Use AuthorizedKeysCommand with fingerprint support
The problem
Accessing a git repo through SSH has become really slow.
for i in {0..20} ; do
{ time git ls-remote git@gitlab.com:gitlab-org/gitlab-development-kit.git ; } 2>&1
done | awk 'BEGIN {total=0 ; max=0 ; min=10} /^git/ {if($10 > max) max = $10} {if ($10 != "" && $10 < min) min=$10} {total+=$10} END {print "total " total " avg " total/20 " min " min " max " max}'
total 154.159 avg 7.70795 min 5.508 max 11.007
Whereas HTTP Access is just way faster
for i in {0..20} ; do
{ time git ls-remote https://gitlab.com/gitlab-org/gitlab-development-kit.git ; } 2>&1
done | awk 'BEGIN {total=0 ; max=0 ; min=10} /^git/ {if($10 > max) max = $10} {if ($10 != "" && $10 < min) min=$10} {total+=$10} END {print "total " total " avg " total/20 " min " min " max " max}'
total 19.088 avg 0.9544 min 0.775 max 1.505
Independently of the project, some tests had been executed to check if a private repo behaves the same way and it did.
The reason
We write all the ssh keys to one authorized_keys file, from older the newer. At this point this file is using 150MB.

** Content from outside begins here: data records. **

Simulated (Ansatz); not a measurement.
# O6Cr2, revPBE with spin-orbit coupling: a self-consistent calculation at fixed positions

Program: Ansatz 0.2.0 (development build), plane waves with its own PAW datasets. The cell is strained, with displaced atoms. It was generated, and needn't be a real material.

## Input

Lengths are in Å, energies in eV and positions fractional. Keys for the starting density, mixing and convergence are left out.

The way openssh searches for a key when a user is authorising is by doing a linear search.
This means that a new user (or an old user with a new key) will force openssh to load the whole file and scan through it on every git ssh operation to find its key. On top of this, the file is not cached by the OS because it is being written pretty much all the time, which also means that IOPS are wasted here.
The solution
The idea is to configure our openssh servers to use an AuthorizedKeysCommand such that using the key fingerprint this command will return only the lines that match the key. This querying feature is already supported in gitlab-shell, so it will require minimum modifications to provide this executable.
In order to have key fingerprint expansion support (included in openssh 6.9) we need to patch openssh in our servers.
This configuration will still support using the authorized_keys file. So from our customers perspective this will be completely optional and only interesting in large enough installations.
To support this, we could provide a script that will apply the patch and configure openssh so anyone can do it.
A sample of this whole process can be found in this blog post: https://blog.heckel.xyz/2015/05/04/openssh-authorizedkeyscommand-with-fingerprint/
Related conversation: https://gitlab.com/gitlab-org/gitlab-git-http-server/issues/2
The plan
-
Add an index to the key fingerprint field in the database. -
Add a method into the internal api in gitlab-ee to find a key by fingerprint (consider mysql limitation on indexes, key cannot be larger than 767 bytes so we can't search by the whole key) -
Check how our fingerprints are, since they were MD5 based initially, and are SHA based now. Consider fixing them in the database. -
Add a specific script command in gitlab-shell to search for this ssh key that will return the whole ssh command line. -
Add the configuration to the omnibus package so we use this feature if it is available. -
Test it in a digital ocean VM instance -
replace workers with ubuntu 16.04LTS https://gitlab.com/gitlab-com/operations/issues/224 -
write chef cookbook to enable this feature -
Write documentation on how to enable this on any other platform that is not ubuntu (patching openssh to support this feature) -
Release this with the new Ubuntu LTS version (in April) so we don't need to provide any patching on openssh
.